In the real world of espionage, however, the passion remained a secret until now and there was no James Bond-style climax to the encounter.

Oleg Gordievsky, a senior KGB double agent, who fled from Russia in the boot of a MI6 car, has revealed that he found the future head of M15 – Dame Stella Rimington – a "beautiful woman" who he would like to have married.

Mr Gordievsky was interviewed for months by Dame Stella, who was then head of counter-espionage, after he defected to the West in the 80s.

He has revealed that, during the interviews, he was secretly thinking "how lovely it would be to have you as a partner, as a friend". He said: "I actually liked her as a woman immensely. She was a beautiful woman. She had beautiful, big green eyes. She was not so tall, she was not too slim. She had curves. My wife in Moscow had divorced me so, strictly speaking, I was a single man and she was a single woman."

Dame Stella, who has recently separated from her husband, said she was surprised by Mr Gordievsky's intentions, after she was informed by Michael Cockerell in a documentary to be broadcast tonight about her life.

"I think that would have been a very strange marriage, I must say," she says. "A marriage between the head of counter-espionage and a director from the KGB would have hit the headlines more than anything else I've done."

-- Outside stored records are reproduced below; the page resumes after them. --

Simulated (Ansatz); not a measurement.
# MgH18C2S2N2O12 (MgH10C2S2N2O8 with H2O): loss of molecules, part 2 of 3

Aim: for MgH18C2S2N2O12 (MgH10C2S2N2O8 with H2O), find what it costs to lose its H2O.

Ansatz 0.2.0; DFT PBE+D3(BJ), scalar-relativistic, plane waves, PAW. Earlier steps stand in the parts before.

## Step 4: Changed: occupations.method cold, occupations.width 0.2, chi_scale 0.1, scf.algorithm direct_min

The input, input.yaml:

Dame Stella, in the first TV interview about her career at M15, paints a picture of an unglamorous, hard-drinking, service where transit vans full of top secret intelligence files were ferried across London.

The spies used to hitch a lift with the vans, which Dame Stella said was an "insecure" way of transporting information between buildings, to go shopping at Marks & Spencer.

The documentary also reveals the hostility she encountered from the Whitehall establishment after she decided to write her memoirs, including from Sir Richard Wilson, the head of the home civil service. One senior diplomat also calls her "a real little madam".